Shrewpost 10: previews

 

I’m wiped out. Yet another last minute adjustment has thrown 4.5 back in flux. The Petruchio tantrum – which we tried Friday at first preview – wasn’t right. At rehearsal Saturday I begged Ceal to give me a line reading for it. “Just tell me what you want! Give me a result and I’ll try to get there!”. But she’d never do that. Sunday matinee, I just marked it, trying to get from the beginning to the end of the scene. Ceal told me afterwards I had nailed it. Few performances of mine have felt as “un-nailed” as that one did. But what do I know?

With some shows, you enter previews feeling confident you’ve got something. With others, you enter with a dark suspicion that things are amiss. With this one, I haven’t a clue. I’ve been so immersed in Kate that I can’t speak with any authority about the rest of it. Friday night felt very lively and exciting. Saturday felt tired. And Sunday I was depressed, but tried to shake it off and got a supportive note after. There are parts of it which are a joy to play. Other parts still feel like frightening, unknown territory.

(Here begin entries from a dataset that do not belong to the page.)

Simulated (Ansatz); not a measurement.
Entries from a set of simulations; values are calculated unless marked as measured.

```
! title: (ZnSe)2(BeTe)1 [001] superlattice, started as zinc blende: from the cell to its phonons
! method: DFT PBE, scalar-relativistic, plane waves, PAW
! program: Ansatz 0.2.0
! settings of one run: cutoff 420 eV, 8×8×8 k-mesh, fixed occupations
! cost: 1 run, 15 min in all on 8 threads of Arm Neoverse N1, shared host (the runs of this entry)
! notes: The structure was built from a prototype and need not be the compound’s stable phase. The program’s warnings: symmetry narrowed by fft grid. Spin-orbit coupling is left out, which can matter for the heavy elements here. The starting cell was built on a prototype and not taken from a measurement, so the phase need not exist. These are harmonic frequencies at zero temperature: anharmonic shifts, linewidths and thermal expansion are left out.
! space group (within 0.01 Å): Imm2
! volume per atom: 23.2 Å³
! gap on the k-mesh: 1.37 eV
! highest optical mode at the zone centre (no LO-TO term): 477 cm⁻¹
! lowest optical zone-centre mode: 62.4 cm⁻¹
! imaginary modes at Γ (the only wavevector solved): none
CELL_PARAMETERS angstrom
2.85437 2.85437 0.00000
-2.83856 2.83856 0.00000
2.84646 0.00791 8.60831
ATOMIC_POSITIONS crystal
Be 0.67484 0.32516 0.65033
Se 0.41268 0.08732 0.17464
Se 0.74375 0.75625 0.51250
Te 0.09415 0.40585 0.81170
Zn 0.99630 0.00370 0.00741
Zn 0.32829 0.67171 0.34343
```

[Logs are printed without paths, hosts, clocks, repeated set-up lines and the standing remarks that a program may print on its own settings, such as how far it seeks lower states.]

And my general glower has returned. It landed on me with a thud Sunday morning and was bolstered by aggravating notes before the show. I can’t tell anymore what part of my experience is my own, what part is Kate’s and what part arises from working a really difficult character.

My Mom sent me a book called When Things Fall Apart by Pema Chodron. Apt title. There is some wisdom and solace in it.